“With cybercrime, the perpetrator can be anywhere”

“The main problem with cybercrime is that the perpetrator can be anywhere, including in a different country,” says Dr Alessandro Buono, EUPOL COPPS Cybercrime Expert from Italy. “This is why it’s really important to work on prevention – for example awareness raising of the risks”.

Dr Buono has been advising the Palestinian Civil Police’s (PCP) Cybercrime Unit since November 2018. He is complimentary about the Palestinian colleagues he works with, “The PCP has a good capability – they have the knowhow and the technology to face these crimes. My first step when arriving was to work with the PCP on a detailed assessment of the crimes that they have to deal with and the human and technological capacities they have to address these”.

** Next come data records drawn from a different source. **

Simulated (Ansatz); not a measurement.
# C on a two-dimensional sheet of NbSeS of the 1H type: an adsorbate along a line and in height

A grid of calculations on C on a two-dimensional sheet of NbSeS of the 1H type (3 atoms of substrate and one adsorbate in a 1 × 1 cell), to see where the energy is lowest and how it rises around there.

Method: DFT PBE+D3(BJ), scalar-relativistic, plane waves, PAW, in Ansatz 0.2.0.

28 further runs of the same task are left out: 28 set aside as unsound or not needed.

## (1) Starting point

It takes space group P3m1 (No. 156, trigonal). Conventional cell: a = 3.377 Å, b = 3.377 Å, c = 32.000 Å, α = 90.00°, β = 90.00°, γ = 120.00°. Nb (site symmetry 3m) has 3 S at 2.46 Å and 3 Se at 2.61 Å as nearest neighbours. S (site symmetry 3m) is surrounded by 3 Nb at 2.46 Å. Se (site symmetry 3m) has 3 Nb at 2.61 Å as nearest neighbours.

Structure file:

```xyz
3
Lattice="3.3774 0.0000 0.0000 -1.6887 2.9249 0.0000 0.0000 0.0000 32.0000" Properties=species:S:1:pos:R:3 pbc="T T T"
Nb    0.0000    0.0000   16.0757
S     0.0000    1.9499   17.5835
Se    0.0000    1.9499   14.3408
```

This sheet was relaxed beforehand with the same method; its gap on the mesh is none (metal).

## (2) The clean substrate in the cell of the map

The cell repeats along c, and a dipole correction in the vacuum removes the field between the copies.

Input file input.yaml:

“The type of cybercrime that Palestinians face is different to that in Europe. The use of the internet and new media is different”. Dr Buono continues, “Financial crime, such as hacking bank details, or copying credit card details, is rare compared to Europe – the most common cybercrime in Palestine is blackmail, a crime that affects the psychological and moral integrity of the victim”.

Asked to provide some examples of the kinds of blackmail victims face, he explains, “The criminal uses social media – e.g. Facebook or WhatsApp to catch the interest of the victim and start a relationship. The relationship becomes deeper, and the criminal starts asking for things like intimate photos. The blackmailer then threatens to share the photos with family members or friends on social media and extorts money”.

The Italian cybercrime expert underlines that both men and women can fall victim to these sorts of scams, but underlines, “in Palestine the consequences for female victims can be more severe. Because of the traditional position of women in society, they can suffer a secondary victimisation – after being victims of the crime, they might also be victimised by part of the community. ”.

Dr Buono notes the difficulty of tracking down blackmailers, “The perpetrators of these crimes may not be located in Palestine, they usually live in other Arabic-speaking countries such as Egypt, Tunisia or Morocco. So we have been working with the PCP mainly on prevention. We are trying to reach sections of Palestinian society to make sure they don’t become victims”.

He notes that for certain people, talking about the issue is taboo, “In certain parts of Palestinian society, even talking about this problem attracts criticism, so you have to be careful how you approach it. It’s important to reach potential victims – especially in places like schools and universities, and get support for prevention measures”.

Dr Buono is currently working with the PCP on a campaign to warn people about the dangers of online blackmail scams. This campaign builds on awareness raising work he has already supported the PCP with, including producing a brochure distributed to schools and universities.

He has the following advice for people on how to keep safe online, “The principle is don’t trust people you don’t know. Be aware, be careful, be wary of establishing a connection with people you don’t know, monitor the people who want to become friends on Facebook and know that criminals use fake identities”.

He adds, “don’t disclose information publicly – the more pictures you put online, the more people know about you, your habits, your interests. That’s precious information for a criminal! Make your accounts private, change your passwords frequently and make your devices more secure – your phone can be stolen and this can become a very easy way to target a victim”.Dr Buono stresses that he’s not against people using social media, “we cannot stop society, we cannot stop social media, we just have to be careful”.

He concludes by urging victims to talk the police, “Report the crime – this will give the police more information for their investigations and help prevent future crimes”.